The bodies of seven ethnic Shan villagers have been found in shallow graves, apparently executed with shots to the head, as accusations fly between warring ethnic armed groups over responsibility for their deaths amid fighting that has displaced several thousand civilians.

Senior officials of an ethnic Shan armed group and a Shan political party accused forces of the Ta’Ang National Liberation Army (TNLA) of killing the seven men from Mine Gone village in Kyaukme township on February 7.

TNLA vice chair Tar Gote Ja denied his group was responsible. “We don’t do those kind of lawless activities. If they have evidence, then show it,” he told The Myanmar Times by telephone. “Rumours” were spreading among people, he said.

The area is reported to be now under the control of government troops who unearthed the bodies.

What began as a territorial fight between two ethnic armed groups, which have split over last year’s government-brokered “nationwide” ceasefire, risks developing into a wider communal conflict between ethnic Shan and Ta’Ang (Palaung) villagers who have long lived together in northern Shan State.

Colonel Sai Hsu, spokesperson of the Shan State Progress Party (SSPP), told reporters in Kyaukme after meeting relatives of the victims that TNLA troops had killed the seven ethnic Shan civilians.

“We already have evidence they were murdered by shots to their heads,” he said.
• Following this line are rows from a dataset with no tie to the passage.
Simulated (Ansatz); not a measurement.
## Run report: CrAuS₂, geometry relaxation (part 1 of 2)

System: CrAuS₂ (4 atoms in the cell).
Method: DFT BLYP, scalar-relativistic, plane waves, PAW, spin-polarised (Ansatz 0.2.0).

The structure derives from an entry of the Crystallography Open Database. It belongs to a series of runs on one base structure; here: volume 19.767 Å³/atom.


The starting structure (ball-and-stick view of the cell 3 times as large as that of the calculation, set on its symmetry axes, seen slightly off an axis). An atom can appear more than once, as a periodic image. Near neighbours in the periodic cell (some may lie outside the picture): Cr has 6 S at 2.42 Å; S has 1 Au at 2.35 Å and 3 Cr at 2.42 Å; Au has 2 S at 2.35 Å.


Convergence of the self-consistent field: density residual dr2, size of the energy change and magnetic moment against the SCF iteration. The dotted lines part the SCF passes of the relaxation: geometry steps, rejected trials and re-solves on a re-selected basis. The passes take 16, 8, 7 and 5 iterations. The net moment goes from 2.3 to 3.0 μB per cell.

The SSPP is an ethnic armed group that has offered to mediate in the fighting between the TNLA and the Restoration Council of Shan State (RCSS).

Sai Maung, a central executive committee of the Shan Nationalities League for Democracy, a political party with elected MPs, also accused the TNLA of responsibility. He said TNLA fighters had seized 10 people from Mine Gone village on February 6 then took them to Tot Sang village where seven were killed the next day. He said Tot Sang villagers buried them in a nearby Chinese cemetery.

“TNLA soldiers killed them because they found two old walkie-talkies. They released three of them. They also threatened to burn down houses in Tot Sang,” he said.

He said some of the villagers belonged to the Myatta Sattwun organisation involved in microfinance using funds from Lashio’s Mansu monastery, and that the villagers had received walkie-talkies to communicate among themselves.

Sayadaw U Kalyarna, a monk of Myatta Sattwun in Kyaukme township, confirmed that at least one of the victims was a member of the organisation.

“We have seen the dead bodies but I am not certain they are all these seven missing villagers,” he said.

The monk showed pictures of the dead bodies, which were taken by villagers and sent by cell phone. Pictures also showed government soldiers digging up the graves.

According to the SSPP, two villagers were in their 50s, one was 40 and one was 22 years old. Relatives of the other three have not been traced.

Villages are still seeking refuge in the small town of Kyaukme to escape continued fighting between the TNLA and RCSS.

Sai Maung, who is helping resettle IDPs, said over 3000 people had arrived in temporary camps. The total number of displaced was far higher because many others had gone to stay with relatives in other townships, he said.

Daw Ngwe, 57, who made it to Kyaukme yesterday from Kalar Wing village, said TNLA soldiers had taken her two-year-old ox and all her chickens. She said she and other villagers had hidden from the TNLA for three days in the jungle.

“I was so afraid of that bad war experience which I have never had in my life before,” she said.

U Eik Hla, who is 50, said he fled from his ethnic Palaung village because he was afraid of being forcibly conscripted by the TNLA. He plans to go to China.

“They were demanding 30 people from our village to enter their army to serve as necessary. All of the young men left the village to hide,” he said.